Mixing Datasets#

Training a model often requires combining data from multiple different sources. Streaming makes combining these data sources, or streams, easy and configurable. See the main concepts page for a high-level view of distributed training with multiple streams.

Using Streams#

A stream is a data source, as a collection of shard files (or set of subdirectories containing shard files). Shard files can optionally be compressed. Streams are represented by the streaming.Stream object. Similar to streaming.StreamingDataset itself, a Stream object can take in remote and local paths – see here for an example.

It is possible, though not recommended, for streams to have different schemas.

Configuring the data mix#

The proportion, repeat, or choose arguments to Stream are used to configure different dataset mixing schemes. Only one of them may be set at a time, and all streams must use the same mixing scheme (e.g., Stream A with proportion and Stream B with choose are incompatible).

  • proportion: Specifies how to sample this Stream relative to other Streams.

  • repeat: Specifies the degree to which a Stream is upsampled or downsampled.

  • choose: Specifies the number of samples to choose from a Stream.

Let’s look at some examples of dataset mixing in action.

Using proportion for relative weighting#

As an example, let’s say we have Stream A with 100 samples and Stream B with 200 samples. The epoch_size, if not set, will default to the total number of unique samples – in this case, 300. To configure our training dataset to be 25% from Stream A and 75% from Stream B, we simply set proportion to those values:

stream_A = Stream(
    remote = 's3://stream_A_remote',
    local = '/tmp/stream_A',
    proportion = 0.25,
)
stream_B = Stream(
    remote = 's3://stream_B_remote',
    local = '/tmp/stream_B',
    proportion = 0.75,
)
dataset = StreamingDataset(
    streams = [stream_A, stream_B],
)

Since epoch_size has not been specified, the epoch will be 300 samples long, of which 75 samples will come from Stream A, and 225 from Stream B. Equivalently, we could have also set proportion to 2 for Stream A and 6 for Stream B for the same weighting – StreamingDataset will normalize the proportion weights.
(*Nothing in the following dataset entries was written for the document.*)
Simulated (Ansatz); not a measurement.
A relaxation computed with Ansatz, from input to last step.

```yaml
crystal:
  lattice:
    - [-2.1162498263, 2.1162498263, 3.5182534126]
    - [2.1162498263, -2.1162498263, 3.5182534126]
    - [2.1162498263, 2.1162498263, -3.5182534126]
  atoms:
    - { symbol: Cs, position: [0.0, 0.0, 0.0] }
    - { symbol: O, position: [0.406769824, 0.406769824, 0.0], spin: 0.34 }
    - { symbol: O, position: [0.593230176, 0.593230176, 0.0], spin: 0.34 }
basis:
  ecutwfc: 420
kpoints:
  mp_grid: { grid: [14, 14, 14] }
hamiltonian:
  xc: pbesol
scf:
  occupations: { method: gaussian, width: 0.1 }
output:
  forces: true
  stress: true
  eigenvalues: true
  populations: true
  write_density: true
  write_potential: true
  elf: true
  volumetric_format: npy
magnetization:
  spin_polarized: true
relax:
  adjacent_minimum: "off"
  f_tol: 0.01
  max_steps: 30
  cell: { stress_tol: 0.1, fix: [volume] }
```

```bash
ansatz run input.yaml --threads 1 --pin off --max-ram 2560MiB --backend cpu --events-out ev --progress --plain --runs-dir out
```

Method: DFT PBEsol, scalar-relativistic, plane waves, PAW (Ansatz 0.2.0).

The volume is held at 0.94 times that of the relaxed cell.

If epoch_size is explicitly set, then proportions will apply to that value instead. For example, if epoch_size was passed as 400 to StreamingDataset, as below, and proportions stayed the same, then in each epoch, 100 samples would be from Stream A and 300 would be from Stream B.

dataset = StreamingDataset(
    epoch_size = 400,
    streams = [stream_A, stream_B],    # With proportions A: 0.25 and B: 0.75.
)

For multi-epoch training, to control how samples are chosen between epochs, see the inter-epoch sampling section.

Using repeat for absolute weighting#

It can be useful to specify how many times to upsample or downsample a Stream – the repeat argument fulfills this use case. For example, to see every sample from Stream A 3 times per epoch, simply set repeat to 3:

stream_A = Stream(
    remote = 's3://stream_A_remote',
    local = '/tmp/stream_A',
    repeat = 3,
)

To downsample a stream, meaning that only a fraction of the total samples from that stream are seen every epoch, set repeat to less than 1. For example, to see only a quarter of the samples from Stream A per epoch, set repeat to 0.25.

Using choose for absolute weighting#

Specifying the absolute number of samples to choose from a Stream can also be useful when mixing datasets. Use the choose argument to indicate the number of samples to take from a stream per epoch. For example, to see exactly 250 samples from Stream A per epoch, set choose to 250:

stream_A = Stream(
    remote = 's3://stream_A_remote',
    local = '/tmp/stream_A',
    choose = 250,
)

Batching Methods#

Controlling how a global batch is constructed is a requirement for some training runs. StreamingDataset’s batching_method argument takes in three different options to configure the composition of each global batch:

  • 'random': (default) Global batches respect dataset mixing in expectation. Stream proportions can vary somewhat between batches.

  • 'stratified': Every global batch respects dataset mixing exactly. Can help mitigate loss spikes and divergence by making sure stream proportions hold for every batch.

  • 'per_stream': Each global batch contains samples from only one stream at a time. Particularly useful when your streams contain data of different tensor shapes/sizes, so that each batch can contain samples of the same shape/size.

  • 'device_per_stream': Each device batch contains samples from only one stream at a time. Like per_stream, this is useful when mixing data from streams with different tensor shapes/sizes. Crucially, by mixing at the device batch level, each global batch can still contain samples from multiple streams.

As an example, suppose we have Stream A (green) and Stream B (blue), each making up half of our total dataset. Applying each of the batching methods would make global batches look like this:

Batching Methods

Each bar represents a single global batch. We see that random batching can have some variance in stream composition, while stratified batching keeps composition exact, and per_stream batching constructs each batch with a single stream.